3 Tips For Better Life Science Presentations

It is a difficult task to present scientific data to an audience in a relevant way. Put yourself in your audience’s shoes. There is a great cognitive load involved in processing novel concepts and computing data in a short amount of time. When a presenter rattles off statistics or plasters large data sets on the screen, it is impossible to process that information and listen to what the presenter is saying at the same time.

Our job as presenters is to summarize our work into takeaway points and to guide our audience to a greater understanding of those points. Often, since we are close to our projects, we fail to include key pieces of information that would allow the audience to understand our work. We must take a step back and see the data as someone new to the project would see it.

Even the most non-artistically-inclined presenter can benefit from an understanding of basic visual communication principles. People remember information better when they’re able to picture it in a way that makes sense, and presentations that tap into this have a much bigger impact than those that rely solely on text. Getting a grasp on these basic principles will help you to bridge the communication gap, so your audience will be as excited as you are about your results!
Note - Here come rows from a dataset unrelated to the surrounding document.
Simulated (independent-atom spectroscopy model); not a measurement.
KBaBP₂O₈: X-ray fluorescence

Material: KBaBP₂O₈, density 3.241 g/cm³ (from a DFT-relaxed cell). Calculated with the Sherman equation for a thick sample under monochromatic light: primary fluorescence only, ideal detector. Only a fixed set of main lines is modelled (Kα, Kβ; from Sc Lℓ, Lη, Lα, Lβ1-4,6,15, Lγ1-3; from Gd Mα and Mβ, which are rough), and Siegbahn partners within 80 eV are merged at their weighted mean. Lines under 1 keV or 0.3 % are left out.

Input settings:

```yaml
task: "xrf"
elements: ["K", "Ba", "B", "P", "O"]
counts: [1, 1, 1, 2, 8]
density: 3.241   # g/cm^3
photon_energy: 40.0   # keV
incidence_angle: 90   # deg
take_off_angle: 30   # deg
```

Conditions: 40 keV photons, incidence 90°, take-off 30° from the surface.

1. Keep it simple, scientists

All too often, presenters crowd slides with text and read through each slide as they lecture. This comes across as lazy, and it’s really hard for the audience to follow. It’s much more effective to simplify your text down to just a few bullet points, ideally with a picture on each slide to reinforce information as you speak. Your audience will associate the image with the information you present and thus be better able to recall it.

If you take away nothing else, remember this: edit down your work to just a few short, simple bullet points on each slide, and include images when possible. Don’t ever crowd the slide with blocks of text or large amounts of data. You’ve probably heard the anecdote: if you can’t explain what you’re doing to a child, you don’t understand what you’re doing. Making your presentation simple doesn’t mean “dumbing it down” for a lay-audience. It actually takes a greater understanding of your work to condense it down to its essential components.

2. Use charts, not tables

Scientific presentations almost always involve data. While tables are the easiest way to get that data onto the screen, unfortunately they are the least effective way to display that data or demonstrate its meaning. Likewise, spouting large amounts of data verbally is impossible for your audience to digest, and this is the quickest way to lose their attention. Charts and diagrams are absolutely crucial for presenting data. Even the guy in the back of the room will quickly and easily see all of your data at once and can focus on listening to your explanation for what it means. Don’t forget to apply the first principle here too – make your charts simple and focused.

3. Tell a story

Begin your presentation with a simple diagram summarizing the scope of your presentation and the main points you will be making. Again, keep it simple, and use images when possible. In between sections of your presentation, remind your audience of where we are in the big picture by referencing the diagram. Briefly summarize what we’ve covered and where we are going next – this will help keep your audience engaged instead of being lost in information overload.

Throughout your presentation, create a logical flow from one set of data to another using lines, arrows, and images. Think of it as storytelling, where your job is to guide your audience from the beginning to the end, including your successes and failures along the way. For inspiration, do a google search for best infographics – you’ll see how the pros take complex information and guide the viewer through each point step by step.